The GOP’s self-examination on the 2012 election debacle rightly identifies marketing and messaging and lack of a ground game as contributors to that mess.
But the GOP’s self-exam missed a potentially fatal problem for the party: the American people simply do not trust Republicans on the budget.
Read this paragraph from The Hill carefully. Read all of it. It should tell you everything you need to know.
More voters trust the Democratic Party than the Republican Party on budgetary issues, according to the results of a new poll for The Hill — even though a strong majority actually prefer Republican fiscal policies [emphases added].
Now do see how bad things are for the Republicans?
Marketing Can’t Fix Trust
Bad marketing is fairly easy to fix. The world is full of marketing scientists, strategists, and copywriters. It’s just a matter of humility and money.
But marketing can’t fix a company that people just don’t trust. And, right now, people don’t trust the Republicans. What’s worse is that the GOP did not identify trust among its seven problems.
Are Republicans Incompetent Or Threatening?
Trust comes in two forms: Warmth and Competence. According to researchers, social animals—like people—must evaluate others on two scales with these questions:
- Do they mean me harm or good?
- Are they competent to deliver on their intent?
The Hill poll did not delve into this question, but we know this much: 55 percent of Americans believe that the GOP is lying about the Ryan budget (threat) or incapable of carrying it out (incompetent) or both.
Here Are the Numbers on Budget Preferences
The Hill designed their poll so people wouldn’t know which party proposed which budget solutions. When presented this way, here’s how people responded:
The Ryan Budget beats the Patty Murray Budget by a whopping 55-28. Even among women, Ryan’s budget wins 51-27.
But now look at which party people trust to fix the budget problem:
While 55 percent prefer the Republican budget, only 30 percent trust the GOP on budgetary issues.
The GOP Needs To Learn More About The Trust Issue
Marketing begins with research, and The Hill poll gives the Republicans an immediate challenge: find out if people think they’re insincere, incompetent, or both.

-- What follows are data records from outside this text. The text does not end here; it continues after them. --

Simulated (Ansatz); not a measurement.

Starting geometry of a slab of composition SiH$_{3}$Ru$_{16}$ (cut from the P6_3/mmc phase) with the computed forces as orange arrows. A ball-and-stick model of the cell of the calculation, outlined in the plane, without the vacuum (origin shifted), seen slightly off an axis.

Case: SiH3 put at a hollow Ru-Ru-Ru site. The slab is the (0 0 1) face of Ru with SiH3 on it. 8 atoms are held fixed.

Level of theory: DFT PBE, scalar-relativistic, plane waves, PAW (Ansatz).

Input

In the past, the party and politicians and pundits would simply argue with people, telling the public it’s wrong. That doesn’t work.
And better messaging won’t either. Not until the Republicans know why people don’t trust them.
How the GOP handles this trust issue will tell a lot, and quickly, about its future. If they choose to fight public opinion before understanding it, the Republican candidate for President in 2016 might not finish in the top two.